Teachers With Guns?
In the news this week, the issue of guns in schools has come up again. Only this time, it’s the teachers who could be holding them. Some states are considering legislation that would allow teachers to have guns on campus.
Now, the growing problem of school shootings is no laughing matter, but seriously, we need to think this thing out. After all, many educators are nerds like me. I can’t even master making double sided copies, and you think I can handle a glock?
It’s a glock, right? Did I use that word right?
I’m finding this issue amusing since I know colleagues who have gotten called on the carpet for taking a student’s hat off. “Never touch a student,” we are told “unless you want a law suit.”
This was not always the case. I distinctly remember the study halls of yore. There was none of these pansy small classroom study halls where kids are allowed earphones and iPhones and school work is optional. No, back in the day…it was room 61.

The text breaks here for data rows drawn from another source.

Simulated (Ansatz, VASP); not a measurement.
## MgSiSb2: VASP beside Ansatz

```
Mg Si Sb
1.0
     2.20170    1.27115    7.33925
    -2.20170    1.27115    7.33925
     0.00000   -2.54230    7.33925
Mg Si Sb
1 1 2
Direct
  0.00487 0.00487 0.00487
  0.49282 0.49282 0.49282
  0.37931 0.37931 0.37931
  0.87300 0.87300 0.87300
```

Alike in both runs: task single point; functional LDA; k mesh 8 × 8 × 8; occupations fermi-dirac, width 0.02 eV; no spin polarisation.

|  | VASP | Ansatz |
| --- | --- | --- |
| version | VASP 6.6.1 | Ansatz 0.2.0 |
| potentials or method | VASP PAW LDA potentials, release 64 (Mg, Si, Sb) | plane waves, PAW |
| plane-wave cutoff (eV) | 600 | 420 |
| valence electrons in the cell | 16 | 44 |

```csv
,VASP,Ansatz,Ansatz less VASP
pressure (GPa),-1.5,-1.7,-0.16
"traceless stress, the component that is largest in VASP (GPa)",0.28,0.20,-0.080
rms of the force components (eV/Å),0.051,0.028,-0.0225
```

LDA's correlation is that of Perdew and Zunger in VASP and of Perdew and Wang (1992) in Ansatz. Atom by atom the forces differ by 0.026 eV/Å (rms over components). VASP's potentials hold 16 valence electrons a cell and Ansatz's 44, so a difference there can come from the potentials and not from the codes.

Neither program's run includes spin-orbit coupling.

Room 61 was not a place you wanted to be. Every student in the school who had study hall was scheduled there. In my memory, there were endless rows of desks lined up perfectly in the long room. There was no talking. There was no sleeping. It was a mini version of prison.
And the guards? I know it was not my imagination that they chose the largest and most intimidating male staff members to keep it running ship shape. Rumor had it one of them was a trained Navy Seal. The other, a Shop teacher, we called “The Hammer” (not to his face, of course).These two men strolled up and down the rows, keeping order and squashing rebellion. Punishment was swift and severe. Passing a note to a friend a few rows over? Be prepared to have it read out loud in front of the entire aggregation. Trying to catch a few Zzzs? Well, then it serves you right when one of them slams an oversized dictionary down on the floor next to you.
But just as oppressive regimes have always existed, so too have those who defy them. Yes, there were rebels among us even then and the greatest of them was Steven Rogers. Steven might have weighed 130 pounds soaking wet, but his heart was large in a William Wallace kind of way. By grade nine, he’d gone rogue and decided to dedicate his education to trying to one up the Powers That Be. A noble, but unfortunate goal in high school.
Steven didn’t care. He taunted the Establishment, laughing in the face of danger. Back in those days, one of the biggest sins you could commit was running in the halls. Room 61 was near a stairwell and Steven had found a way to throw a wrench in the finely tuned discipline of room 61 in a fruitless but inspiring manner.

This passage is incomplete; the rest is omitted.